NEW YORK — The most expansive plans in years to impose new oversight on the New York Police Department passed the City Council early Thursday, as lawmakers voted to create an outside watchdog and make it easier to bring racial profiling claims against the nation's largest police force.
Both passed with enough votes to override expected vetoes, marking an inflection point in the public debate and power dynamics that have set the balance between prioritizing safety and protecting civil liberties here.
Proponents see the legislation as a check on a police department that has come under scrutiny for its heavy use of a tactic known as stop and frisk and its extensive surveillance of Muslims, as disclosed in a series of stories by The Associated Press.
"New Yorkers know that we can keep our city safe from crime and terrorism without profiling our neighbors," Councilman Brad Lander, who spearheaded the measures with fellow Democratic Councilman Jumaane Williams, said at a packed and emotional meeting that began shortly before midnight and stretched into the early morning.
Lawmakers delved into their own experiences with the street stops, drew on the city's past in episodes ranging from the high crime of the 1990s to the 1969 Stonewall riots that crystallized the gay rights movement, and traded accusations of paternalism and politicizing. In a sign of the national profile the issue has gained, NAACP President Benjamin Jealous was in the audience, while hip hop impresario Russell Simmons tweeted to urge the measures' passage.
Critics say the measures would impinge on techniques that have wrestled crime down dramatically and would leave the NYPD "pointlessly hampered by outside intrusion and recklessly threatened by second-guessing from the courts," in Mayor Michael Bloomberg's words. He vowed in a statement minutes after the vote to veto the measures and continue urging lawmakers to take his side.
But while it's too soon to settle how the initiatives may play out in practice if they survive the expected veto, they already have shaped politics and perception.
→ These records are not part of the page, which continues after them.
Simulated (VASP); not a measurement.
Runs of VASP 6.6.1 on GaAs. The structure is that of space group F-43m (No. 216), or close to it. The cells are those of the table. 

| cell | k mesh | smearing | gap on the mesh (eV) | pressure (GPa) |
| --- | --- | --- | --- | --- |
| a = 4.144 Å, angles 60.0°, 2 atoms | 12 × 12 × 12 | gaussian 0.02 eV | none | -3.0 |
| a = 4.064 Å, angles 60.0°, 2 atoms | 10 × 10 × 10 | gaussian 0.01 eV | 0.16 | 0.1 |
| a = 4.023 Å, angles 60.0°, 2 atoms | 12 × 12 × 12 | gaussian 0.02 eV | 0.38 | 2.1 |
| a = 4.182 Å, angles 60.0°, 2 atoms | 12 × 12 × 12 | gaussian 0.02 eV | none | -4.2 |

Besides giving ground to complaints that the NYPD hasn't been sensitive enough to civil rights and racial fairness, the legislation has put the three-term mayor and his popular police commissioner, Raymond Kelly, in the uncommon position of possibly losing a high-profile fight on public safety. They have gone to lengths to make their criticisms heard, most recently in a Monday news conference at which Bloomberg envisioned gang members lodging discriminatory-policing complaints and Kelly invoked "al-Qaeda wannabes."